I should not have said it.

‘What?’ said he.

‘Are you finished?’

‘You expected more?’

Fury took possession of me. Oh, my dear coz, the number of times when, as a young girl, my governess and my mother told me that temper would be the ruin of me. They could not have dreamed how right they would prove to be. ‘Yes,’ I spat. ‘I expected more. Have I gone through the humiliation of pretending to resist rape, only to be disappointed by…by’ and I pointed to his shrivelled cock, now even less impressive than it had been, ‘by that?’

If my governess and my mother thought that I had a temper, they should have seen Mountbank’s! He bent down and slapped me hard across the cheek. ‘You are experienced in men, I suppose.’

‘Enough to know when I have been left unsatisfied,’ shouted I.

‘Are you, bedamm? And you are unsatisfied, are you? We must see how we can assist you with that.’ And he turned and beckoned to his groom.

The man was beside me in a moment. He wore the native costume, which is much quicker to remove than a European’s. In two seconds he was naked. His shaft stood rigid. I looked at Mountbank from where I lay.

‘At least he has the organ of a man,’ I sneered.

Mountbank spoke to him. He fell upon me. We need not dwell on the rude mechanics of the thing. I was rogered. Well. By someone who knew what he was doing and did it with efficiency.

When finally he withdrew I lay still for several moments, catching my breath. ‘Are you satisfied now?’ scowled Mountbank.

‘Yes, thank you,’ I said, mustering as much calmness as I could. ‘That will do very nicely.’ I sat up and began to dress.

Mountbank and his man moved away. Mountbank said something and the other laughed before replying. Mountbank lit a cigar.

When I was fully dressed, Mountbank came towards me. His man was hoisting the unused picnic hamper back on to his horse.

‘Where is he going with that?’ I asked. ‘We have not eaten and he has given me a hunger.’

‘I asked him whether we were the first with you,’ Mountbank said. ‘He says there is no possibility of that. My dear, I do not eat with harlots.’

We rode back in silence. Anger was dissipating, to be replaced by fear. What had I done? I was to find out soon enough.

In the second example an army officer, once again in India, writes to an old fellow-soldier to tell him about his latest adventures:

To my story. Once I had her naked, I began an assault on her arse—first with kisses and caresses and then with the full weight of my open palm. By God, old man, I spanked the woman! Do you remember that young’un who so provoked you and me with her airs? Or what we thought were her airs? As we discovered some little too late, she was the daughter of a Rural Dean and not the streetwalker we had taken her for. I do believe we’d both have been cashiered had not that trouble broken out in Rajput, and every man needed for the fray. I still would not go within twenty mile of Gloucester, even today, for fear of the Dean’s wrathful countenance. I don’t think, old chap, you should have offered to marry her off to your Company Quartermaster as a ruined girl. That only made matters worse, if you want my frank opinion.
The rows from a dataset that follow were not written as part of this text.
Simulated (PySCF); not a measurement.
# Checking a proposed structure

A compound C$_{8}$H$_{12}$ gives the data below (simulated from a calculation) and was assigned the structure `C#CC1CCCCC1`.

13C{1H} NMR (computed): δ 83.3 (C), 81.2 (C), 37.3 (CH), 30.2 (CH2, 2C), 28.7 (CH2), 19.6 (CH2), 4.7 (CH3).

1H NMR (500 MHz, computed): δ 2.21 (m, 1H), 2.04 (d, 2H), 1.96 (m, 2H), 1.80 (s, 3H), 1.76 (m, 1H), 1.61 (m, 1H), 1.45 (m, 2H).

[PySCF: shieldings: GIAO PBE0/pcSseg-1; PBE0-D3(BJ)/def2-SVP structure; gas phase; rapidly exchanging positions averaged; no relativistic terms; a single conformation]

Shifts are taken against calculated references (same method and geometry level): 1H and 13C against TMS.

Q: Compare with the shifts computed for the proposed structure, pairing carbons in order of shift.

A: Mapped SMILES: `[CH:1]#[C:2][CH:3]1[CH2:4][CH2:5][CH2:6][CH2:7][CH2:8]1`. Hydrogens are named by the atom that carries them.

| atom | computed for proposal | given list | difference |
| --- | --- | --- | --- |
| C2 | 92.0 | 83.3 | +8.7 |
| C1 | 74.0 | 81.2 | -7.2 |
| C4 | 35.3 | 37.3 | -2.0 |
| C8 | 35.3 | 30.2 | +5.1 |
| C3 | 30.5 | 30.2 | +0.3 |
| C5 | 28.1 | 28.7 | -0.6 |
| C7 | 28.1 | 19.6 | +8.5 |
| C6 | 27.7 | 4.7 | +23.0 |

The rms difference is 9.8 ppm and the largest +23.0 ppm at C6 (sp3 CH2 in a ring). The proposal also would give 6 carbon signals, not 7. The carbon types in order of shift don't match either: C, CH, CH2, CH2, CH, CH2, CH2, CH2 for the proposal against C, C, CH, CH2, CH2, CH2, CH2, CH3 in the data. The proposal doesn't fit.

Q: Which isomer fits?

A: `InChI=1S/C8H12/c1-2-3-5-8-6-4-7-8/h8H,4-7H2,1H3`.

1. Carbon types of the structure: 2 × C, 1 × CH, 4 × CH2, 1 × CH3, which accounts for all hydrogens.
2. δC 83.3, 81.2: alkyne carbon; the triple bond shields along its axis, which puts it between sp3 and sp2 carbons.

I said at the beginning of this post that Mandrill Press requires that sex scenes be there for a purpose—that they carry the story forward. You may by now be wondering what purpose these extracts serve, so let me show you how that second one continues:

Be that as it may, I spanked the widow Marjoram with the same vigour we used on that poor victim of mistaken identity, but in this case to more gratifying effect. If I told you she had loved my ministrations beyond all imagining, I should be understating the impact I had upon her.

(Impact! I do not know how I maintain the levity of heart to make these puns. Perhaps it is the recollection of that day, or even of what was to come later with Halanda. But I think, do you know, that I have always been a fellow who saw the rosy side of life, whatever my predicament. Even being whacked at school by old Thwaites. Remember him? Even then I could still raise a laugh. And now I come to think of it, wasn’t he the chappie who said puns were the lowest possible form of wit? The man knew nothing worth knowing about humour).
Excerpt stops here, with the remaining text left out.